While Android 6.0 #Marshmallow (also known as Android M) for the Samsung #Galaxy Note 5 (#Note5) has been rolled out a few months ago, some users are just getting notifications about. It’s because the roll out of a firmware update depends on the carrier and more often it’s made available for users by region.
Since it’s a major update, many have been anticipating it especially that it will bring some performance-related improvements, fixes to common problems and new features. But anticipation turned into frustration as some users reported some serious problems with their phones shortly after they installed the update.
In this post, I will tackle one of the most common issues reported by users–Note 5 noticeably slowed down after Marshmallow was installed.
Before we go to our troubleshooting, for our readers who may have other concerns, make sure you visit our troubleshooting page as we’ve already addressed hundreds of problems with this phone since it was released. Find issues that are similar or related to yours and use the solutions we suggested.
If you need further assistance, we offer free Android support. All you gotta do is fill up our Android issues questionnaire and make sure you provide us with as much information as possible. Remember that the more information you provide, the more accurate our solutions will be.
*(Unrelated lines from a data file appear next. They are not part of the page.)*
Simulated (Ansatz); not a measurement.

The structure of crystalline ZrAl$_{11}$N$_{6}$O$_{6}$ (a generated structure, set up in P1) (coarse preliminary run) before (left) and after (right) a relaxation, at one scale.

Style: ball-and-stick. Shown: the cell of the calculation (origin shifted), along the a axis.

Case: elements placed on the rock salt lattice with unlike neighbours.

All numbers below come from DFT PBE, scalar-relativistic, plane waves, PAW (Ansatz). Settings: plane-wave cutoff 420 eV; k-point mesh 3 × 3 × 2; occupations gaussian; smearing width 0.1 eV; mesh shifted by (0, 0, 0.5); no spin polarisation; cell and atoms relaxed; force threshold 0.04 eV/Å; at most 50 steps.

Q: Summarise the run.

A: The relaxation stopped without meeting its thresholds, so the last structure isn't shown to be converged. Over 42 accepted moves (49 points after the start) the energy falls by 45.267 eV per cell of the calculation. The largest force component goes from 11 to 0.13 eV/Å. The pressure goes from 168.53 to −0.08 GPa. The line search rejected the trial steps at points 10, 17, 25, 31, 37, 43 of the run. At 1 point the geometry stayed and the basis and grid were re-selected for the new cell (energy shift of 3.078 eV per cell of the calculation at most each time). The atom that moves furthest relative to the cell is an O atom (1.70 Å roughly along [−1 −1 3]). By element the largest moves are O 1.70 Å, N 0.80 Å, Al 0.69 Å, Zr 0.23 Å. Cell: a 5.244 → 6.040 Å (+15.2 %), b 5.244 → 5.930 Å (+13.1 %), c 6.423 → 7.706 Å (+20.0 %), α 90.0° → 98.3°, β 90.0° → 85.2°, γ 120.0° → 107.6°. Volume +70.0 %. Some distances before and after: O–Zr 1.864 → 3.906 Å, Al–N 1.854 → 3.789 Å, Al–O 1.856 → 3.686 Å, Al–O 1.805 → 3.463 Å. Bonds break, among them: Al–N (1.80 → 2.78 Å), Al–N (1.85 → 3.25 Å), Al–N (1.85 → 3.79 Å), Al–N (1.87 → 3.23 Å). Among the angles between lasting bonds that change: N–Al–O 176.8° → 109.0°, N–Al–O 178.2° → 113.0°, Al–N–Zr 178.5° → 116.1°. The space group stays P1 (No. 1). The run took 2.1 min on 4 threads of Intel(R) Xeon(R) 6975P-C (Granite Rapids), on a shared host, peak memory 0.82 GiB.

Galaxy Note 5 became so slow after the Marshmallow update
More often, when it comes to the general performance of the phone, it’s always the firmware that’s responsible, although there were reports that hardware issues also caused the Note 5 to slow down. But the thing is, in this case, we’re talking about a unit that noticeably slowed down after the Marshmallow update. So, it is crystal clear that the firmware is the issue. That being said, here are the things you need to do…
Step 1: Reboot your Note 5 in safe mode
This step is necessary to isolate the problem as there are times when third-party apps cause the phone to slow down or even crash. Considering the Marshmallow update is a big one, some of your downloaded apps may be incompatible with the new OS and if there’s no available update for them, it’s best you uninstall them so they won’t cause any more troubles.
- Turn off your Galaxy S6.
- Press and hold the Power key.
- When ‘Samsung Galaxy S6 Edge’ appears, immediately release the Power key and then press and hold the Volume Down button.
- Continue holding the Volume Down button until the phone finishes the restart.
- When you see Safe Mode on the lower left corner of the screen, release the button.
Once in safe mode, observe your device closely to find out if it’s still slow or sluggish. If so, then it really is the firmware that we have to go after. However, if the phone becomes faster, then there are apps that may have contributed to the problem. Find that app and update or uninstall it, although I’m not saying you should stop there. For all we know, it might be some of the apps and the firmware that have problems.
After you updated or uninstalled suspected apps, boot your device in normal mode and observe to find out if there’s a noticeable improvement to its performance. If not, then the next step will be useful.
Step 2: Delete the system caches
Caches are files created by the firmware so that apps and services run smoothly. More often than not, these files get corrupted during major updates. You need to clear or delete these files so that the new firmware will create caches that are compatible with it and get rid of corrupt ones.
Based on testimonies from users who encountered similar issues with their phones and were able to fix them, wiping the cache partition should be among the steps you need to take and we concur to that. So, here’s how you do it:
- Turn off your Galaxy Note 5.
- Press and hold the following three buttons at the same time: Volume Up key, Home key, and Power key.
- When the phone vibrates, release the Power key but continue to press and hold the Volume Up key and the Home key.
- When the Android System Recovery screen appears, release the Volume Up and Home keys.
- Press the Volume Down key to highlight ‘wipe cache partition.’
- Press the Power key to select.
- When the wipe cache partition is complete, ‘Reboot system now’ is highlighted.
- Press the Power key to restart the device.
This procedure has already been proven effective in fixing problems like this, however, there’s no guarantee that your issue will be fixed. So, if it failed, then you really have to reset your device.
Step 3: Do the master reset on your Note 5
This must come as the last resort due to the fact that your important files, data, pictures, etc. will be deleted when you do this and depending on how much data you need to backup, it may take several minutes to an hour before you can make a backup.
For firmware issues including those that occur after an update, a reset is very effective. So, after you booting your device in safe mode and wiping the cache partition and the problem remained, do the following steps to rule out the possibility that the phone has some issues with the new firmware.
- Remove your Google account and disengage the screen locks to make sure you won’t trip the Factory Reset Protection (FRP).
- Turn off your Samsung Galaxy Note 5.
- Press and hold the Volume Up, Home and Power keys together.
- When the device powers on and displays ‘Power on logo’, release all keys and the Android icon will appear on the screen.
- Wait until the Android Recovery Screen appears after about 30 seconds.
- Using the Volume Down key, highlight the option, ‘wipe data/factory reset’ and press the Power key to select it.
- Press the Vol Down button again until the option ‘Yes — delete all user data’ is highlighted and then press the Power key to select it.
- After the reset is complete, highlight ‘Reboot system now’ and hit the Power key to restart the phone.
If the reset failed as well, then it’s time you sent the phone in for repair.